INA AudioDoc importer

This importer is a special case of AudioDoc format which is an output of the Whisper Algorithm. It was developed to handle ASR radio data provided by the Institut National de l’Audiovisuel (INA) of France.

INA Custom classes

This module contains the definition of INA importer classes.

The classes define Issues and Audio record objects which convert ASR data to a unified canoncial format.

class text_preparation.importers.ina.classes.INABroadcastAudioRecord(_id: str, number: int, xml_filepath: str)

Radio-Broadcast Audio Record for INA’s ASR format.

Parameters:
  • _id (str) – Canonical Audio Record ID (e.g. CFCE-1900-01-02-a-r0001).

  • number (int) – Record number (for compatibility with other source mediums).

id

Canonical Audio Record ID (e.g. CFCE-1900-01-02-a-r0001).

Type:

str

number

Record number.

Type:

int

record_data

Audio record data according to canonical format.

Type:

dict[str, Any]

issue

Issue this page is from.

Type:

CanonicalIssue | None

add_issue(issue: CanonicalIssue) None

Add to an audio record object its parent, i.e. the canonical issue.

This allows each page to preserve contextual information coming from the canonical issue.

Parameters:

issue (CanonicalIssue) – Canonical issue containing this page.

create_iiif() str

Create the IIIF URI for this audio record from all its parts

Returns:

Created IIIF URI for this audio record.

Return type:

str

parse() None

Process the audio record XML file and transform into canonical AudioRecord format.

Note

This lazy behavior means that the record contents are not processed upon creation of the audio record object, but only once the parse() method is called.

property xml: BeautifulSoup

Read XML file of the audio record and create a BeautifulSoup object.

Returns:

BeautifulSoup object with XML of the audio record.

Return type:

BeautifulSoup

class text_preparation.importers.ina.classes.INABroadcastIssue(issue_dir: IssueDir)

Radio-Broadcast Issue for INA’s OCR format.

Parameters:

issue_dir (IssueDir) – Identifying information about the issue.

id

Canonical Issue ID (e.g. [alias]-1940-01-05-a).

Type:

str

edition

Lower case letter ordering issues of the same day.

Type:

str

alias

Media title unique alias (identifier or name).

Type:

str

path

Path to directory containing the issue’s OCR data.

Type:

str

date

Publication date of issue.

Type:

datetime.date

issue_data

Issue data according to canonical format.

Type:

dict[str, Any]

audio_records

list of :obj: INABroadcastAudioRecord instances from this issue.

Type:

list

INA Detect functions

This module contains helper functions to find INA ASR data to import.

text_preparation.importers.ina.detect.INAIssueDir

A light-weight data structure to represent a radio audio broadcast issue.

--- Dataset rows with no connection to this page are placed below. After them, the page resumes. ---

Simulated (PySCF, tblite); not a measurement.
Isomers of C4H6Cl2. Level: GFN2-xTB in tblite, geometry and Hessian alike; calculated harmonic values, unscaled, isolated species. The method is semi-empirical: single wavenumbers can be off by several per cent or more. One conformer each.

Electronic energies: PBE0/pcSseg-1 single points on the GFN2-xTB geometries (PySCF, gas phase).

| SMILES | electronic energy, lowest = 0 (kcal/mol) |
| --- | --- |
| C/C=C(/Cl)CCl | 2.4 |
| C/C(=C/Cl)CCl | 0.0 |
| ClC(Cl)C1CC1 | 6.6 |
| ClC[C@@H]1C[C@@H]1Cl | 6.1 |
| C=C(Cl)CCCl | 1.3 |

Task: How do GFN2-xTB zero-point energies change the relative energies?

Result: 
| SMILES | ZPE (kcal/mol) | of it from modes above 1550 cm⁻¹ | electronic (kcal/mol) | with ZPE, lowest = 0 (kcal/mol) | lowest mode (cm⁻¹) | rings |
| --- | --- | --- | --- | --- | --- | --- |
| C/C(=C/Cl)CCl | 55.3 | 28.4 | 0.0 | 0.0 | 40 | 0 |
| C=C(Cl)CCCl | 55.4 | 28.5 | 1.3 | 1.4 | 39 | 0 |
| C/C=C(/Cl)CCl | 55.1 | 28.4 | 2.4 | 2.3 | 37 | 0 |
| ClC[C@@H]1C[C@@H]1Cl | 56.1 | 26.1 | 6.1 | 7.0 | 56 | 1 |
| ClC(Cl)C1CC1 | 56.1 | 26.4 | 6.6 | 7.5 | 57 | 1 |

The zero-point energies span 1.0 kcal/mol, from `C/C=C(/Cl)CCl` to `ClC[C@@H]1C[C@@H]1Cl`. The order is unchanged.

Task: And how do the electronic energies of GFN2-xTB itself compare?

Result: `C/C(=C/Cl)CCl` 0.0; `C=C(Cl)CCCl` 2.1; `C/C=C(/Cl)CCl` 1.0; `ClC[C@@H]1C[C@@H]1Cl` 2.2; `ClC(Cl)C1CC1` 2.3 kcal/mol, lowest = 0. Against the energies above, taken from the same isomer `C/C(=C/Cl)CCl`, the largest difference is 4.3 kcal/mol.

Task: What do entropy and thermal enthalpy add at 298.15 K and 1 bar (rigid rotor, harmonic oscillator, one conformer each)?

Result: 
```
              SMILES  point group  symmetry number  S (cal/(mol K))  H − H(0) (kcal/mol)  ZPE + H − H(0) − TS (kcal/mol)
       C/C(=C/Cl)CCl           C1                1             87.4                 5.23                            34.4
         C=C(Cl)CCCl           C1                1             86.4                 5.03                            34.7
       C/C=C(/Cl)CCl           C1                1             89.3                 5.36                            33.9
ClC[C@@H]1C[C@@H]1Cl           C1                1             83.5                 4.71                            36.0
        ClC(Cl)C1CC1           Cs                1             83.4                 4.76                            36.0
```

This named tuple contains basic metadata about a newspaper issue. They can then be used to locate the relevant data in the filesystem or to create canonical identifiers for the issue and its pages.

Note

In case of bulletins published multiple times per day, a lowercase letter is used to indicate the edition number: ‘a’ for the first, ‘b’ for the second, etc.

Parameters:
  • alias (str) – Bulletin alias.

  • date (datetime.date) – Publication date or issue.

  • edition (str) – Edition of the newspaper issue (‘a’, ‘b’, ‘c’, etc.).

  • path (str) – Path to the directory containing the issue’s OCR data.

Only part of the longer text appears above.